I'm going to with "Entire Vietnam War" on that. No, wait: how about the Sandinista war, which was so well concealed nobody even fucking knew it happened.
You think terrorists drove us mad with fear, try actually reading some of the history of the 20th century and imagine what we would have done, in an era before our modern feeling of entitlement to privacy and to open dissent, when our enemy was vast, spectacularly well-armed, beat us into space, and had nuclear missiles pointed in our face.
The compass points towards liberty, but sometimes we walk east, or west, or, during the Kennedy and Nixon and Reagan administrations, fucking south.
But there were some very courageous people who did openly dissent. My mother's uncle (John Caughlan) was first kicked out of his law firm and shortly thereafter the ACLU for standing up and saying that the Communist Party USA had Constitutional rights too and they should be defended (and defend them he did for which he earned a year in prison but did not lose his license to practice law and continued the fight pretty much up until his death).

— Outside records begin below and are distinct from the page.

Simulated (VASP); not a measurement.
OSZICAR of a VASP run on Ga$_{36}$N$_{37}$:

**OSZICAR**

It is worth noting that our strong protections of open dissent were specifically created by the court in response to very dramatic overreaches by the government.
Fair point. However the public actually dissented due to Vietnam, which indicates that the propaganda effort was unsuccessful. In today's world, consent has been effectively manufactured.
All three branches of government appear to have overwhelmingly agreed on the new monitoring schemes. We're walking west by northwest; not south. I agree, though, we need to turn northward.